For purposes of this Section 9(q), the term hazardous materials means
materials defined as hazardous substances, hazardous wastes or solid
wastes in CERCLA, RCRA and in any similar federal, state or local
environmental statute. Without limitation, the Seller shall remove and
dispose of all barrels of hazardous materials located at or around its
place of business.
(r) Brokers. There is no broker or finder or other Person
who would have any valid claim against the Seller for a fee, commission
or brokerage in connection with this Agreement or the transactions
contemplated hereby as a result of any agreement, understanding,
arrangement or action by the Seller. The Seller hereby agrees to save
the Buyer harmless and agree to indemnify the Buyer from any Loss or
Litigation Expense incurred by the Buyer on account of a claim by a
broker, finder, or any other Person arising out of this Agreement or
the transactions contemplated hereby as a result of any agreement,
understanding, arrangement, or action by the Seller.
(s) Retained Liabilities. All Retained Liabilities will be
paid by the Seller in accordance with their terms.

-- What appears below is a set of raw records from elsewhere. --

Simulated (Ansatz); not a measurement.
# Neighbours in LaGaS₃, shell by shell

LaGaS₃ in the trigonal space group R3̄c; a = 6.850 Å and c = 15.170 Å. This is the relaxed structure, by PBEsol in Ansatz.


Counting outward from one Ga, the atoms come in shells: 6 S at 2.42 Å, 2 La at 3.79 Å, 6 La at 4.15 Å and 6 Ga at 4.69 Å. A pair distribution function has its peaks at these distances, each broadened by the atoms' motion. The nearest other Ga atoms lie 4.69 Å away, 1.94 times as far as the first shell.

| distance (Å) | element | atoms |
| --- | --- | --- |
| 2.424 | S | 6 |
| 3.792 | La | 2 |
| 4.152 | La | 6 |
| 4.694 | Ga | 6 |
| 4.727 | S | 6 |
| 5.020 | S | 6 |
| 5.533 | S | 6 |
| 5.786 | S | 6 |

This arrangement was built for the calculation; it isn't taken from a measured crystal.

11. Representations and Warranties of the Buyer. The Buyer
represents and warrants to the Seller as follows:
(a) Organization; Good Standing; Power. The Buyer is a
corporation duly organized, validly existing and in good standing under
the laws of the Commonwealth of Massachusetts. The Buyer has the
requisite power, authority and capacity to own, lease and operate its
properties and to carry on its intended business. The Buyer was formed
for the purpose of engaging in, and has not engaged in or conducted any
business other than in connection with, the transactions contemplated
by this Agreement. The Buyer has no liabilities other than any
liabilities incurred in connection with the transactions contemplated
by this Agreement.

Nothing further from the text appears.